However, the current thawing systems have several negative aspects, such as, for example, the physical size thereof and the electrical power consumption.

In this sense, it is further noted that the thawing systems are particularly incapable of being associated with refrigeration systems of "low temperatures" for movable and small- sized refrigerated chambers. Part of such incapability, as can be foreseen, is related to the electrical power consumption of the thawing system, since it is fed by electrical batteries of non-prolonged useful life.

Moreover, one fundamental aspect of movable refrigerated chambers is related to the reduced sizes thereof, wherein the insertion of thawing systems may influence, in a negative manner, such necessity.

On the other hand and as previously mentioned, refrigeration systems of "low temperatures", especially those applied to movable and small-sized refrigerated chambers, present a great loss of efficiency when frozen.

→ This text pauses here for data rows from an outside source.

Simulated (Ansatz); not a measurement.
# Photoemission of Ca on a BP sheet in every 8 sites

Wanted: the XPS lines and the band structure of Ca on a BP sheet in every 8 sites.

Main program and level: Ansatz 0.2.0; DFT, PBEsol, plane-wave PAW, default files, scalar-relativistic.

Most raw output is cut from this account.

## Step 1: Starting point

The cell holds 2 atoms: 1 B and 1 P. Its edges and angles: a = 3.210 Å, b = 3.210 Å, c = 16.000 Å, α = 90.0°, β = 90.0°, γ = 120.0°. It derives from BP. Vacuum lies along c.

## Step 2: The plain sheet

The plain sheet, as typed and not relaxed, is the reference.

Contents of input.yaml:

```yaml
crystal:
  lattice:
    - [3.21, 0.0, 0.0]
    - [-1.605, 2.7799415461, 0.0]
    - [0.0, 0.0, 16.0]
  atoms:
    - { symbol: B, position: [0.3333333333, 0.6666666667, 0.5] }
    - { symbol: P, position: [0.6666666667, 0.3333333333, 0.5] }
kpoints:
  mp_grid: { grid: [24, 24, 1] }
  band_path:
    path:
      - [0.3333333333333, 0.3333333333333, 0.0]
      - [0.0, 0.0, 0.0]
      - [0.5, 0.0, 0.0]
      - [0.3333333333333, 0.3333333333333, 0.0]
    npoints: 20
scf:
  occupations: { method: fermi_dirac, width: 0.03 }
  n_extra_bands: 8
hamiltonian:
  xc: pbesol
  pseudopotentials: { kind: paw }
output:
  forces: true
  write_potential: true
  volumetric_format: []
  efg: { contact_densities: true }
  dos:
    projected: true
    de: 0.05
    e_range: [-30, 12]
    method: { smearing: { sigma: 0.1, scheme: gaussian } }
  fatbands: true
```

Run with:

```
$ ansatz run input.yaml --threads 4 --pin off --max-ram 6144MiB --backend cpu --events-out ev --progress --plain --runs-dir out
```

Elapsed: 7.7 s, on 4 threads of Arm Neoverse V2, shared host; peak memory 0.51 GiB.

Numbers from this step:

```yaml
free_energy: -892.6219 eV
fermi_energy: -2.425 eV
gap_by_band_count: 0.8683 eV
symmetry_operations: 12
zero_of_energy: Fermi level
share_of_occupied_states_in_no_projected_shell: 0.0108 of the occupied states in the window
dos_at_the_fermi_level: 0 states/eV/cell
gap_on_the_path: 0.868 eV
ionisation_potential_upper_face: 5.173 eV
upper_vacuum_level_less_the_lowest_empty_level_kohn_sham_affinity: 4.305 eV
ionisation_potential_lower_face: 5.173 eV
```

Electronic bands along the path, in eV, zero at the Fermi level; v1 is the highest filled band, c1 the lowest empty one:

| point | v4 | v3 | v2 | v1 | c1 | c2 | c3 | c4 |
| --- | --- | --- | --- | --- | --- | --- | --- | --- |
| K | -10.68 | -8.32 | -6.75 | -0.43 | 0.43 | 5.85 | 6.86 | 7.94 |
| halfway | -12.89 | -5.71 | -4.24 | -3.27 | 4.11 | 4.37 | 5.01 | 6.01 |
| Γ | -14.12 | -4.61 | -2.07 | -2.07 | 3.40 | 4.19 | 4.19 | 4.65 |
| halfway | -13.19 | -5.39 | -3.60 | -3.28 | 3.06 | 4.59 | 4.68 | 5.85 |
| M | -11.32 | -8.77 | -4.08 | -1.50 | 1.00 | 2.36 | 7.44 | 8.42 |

In order to solve, in parts, such problems, the current prior art is further composed of special models of evaporators, which are theoretically immunes from freezing (even when subjected to "low temperatures").

One example of such special models of evaporators can be observed in document

US 5,749,242, wherein it is described a complex arrangement of components which theoretically prevent the pipeline of the evaporator (into which the refrigerant fluid flows) from freezing. Said evaporator is fundamentally composed of a concentric group of bodies which, not only require a complex process of assembling, but also conform a structure of non-ideal size for the assembly of a refrigeration system for movable and small-sized refrigerated chambers.

With basis on such scenario, the present utility model patent is developed.

Objectives of the Invention

Thus, one of the objectives of the present invention is the provision of a refrigerated chamber whose refrigeration system is simultaneously free of thawing systems and free of occasional problems caused by freezing their components.

Consequently, it is also one of the objects of the present invention the provision of a refrigeration system that is virtually immune from freezing the evaporator.

It is still another objective of the present invention that the evaporator of the refrigeration system, even if slightly frozen, will not prejudice the thermal efficiency of the entire refrigeration system.

Summary of the Invention

These and other objectives of the instantly revealed invention are totally achieved by the instantly revealed refrigerated chamber, which is composed of a refrigeration system (having a proper source of electrical supply) fundamentally comprising at least one compressor, at least one condenser, at least one expanding element, and at least one evaporator. In this sense, said at least one evaporator comprises at least two pipeline segments which are separated one from the other by at least one spacing element. Each spacing element is composed of an internal circular wall and an external multifaceted wall, wherein said external multifaceted wall is separated from the internal circular wall by at least one radial wall.

Preferably, the pipeline segments of the evaporator are arranged in the interior of the internal circular wall of the at least one spacing element. Also preferably, the air flow to be refrigerated is forced toward the evaporator, in the direction of the faces of the external multifaceted walls.

According to the basic concepts of the present invention, the external multifaceted wall of the spacing element has a hexagonal perimeter and it is separated from the internal circular wall by six radial walls.

Short Description of the Drawings

The present utility model patent will be detailed with basis on the figures described below.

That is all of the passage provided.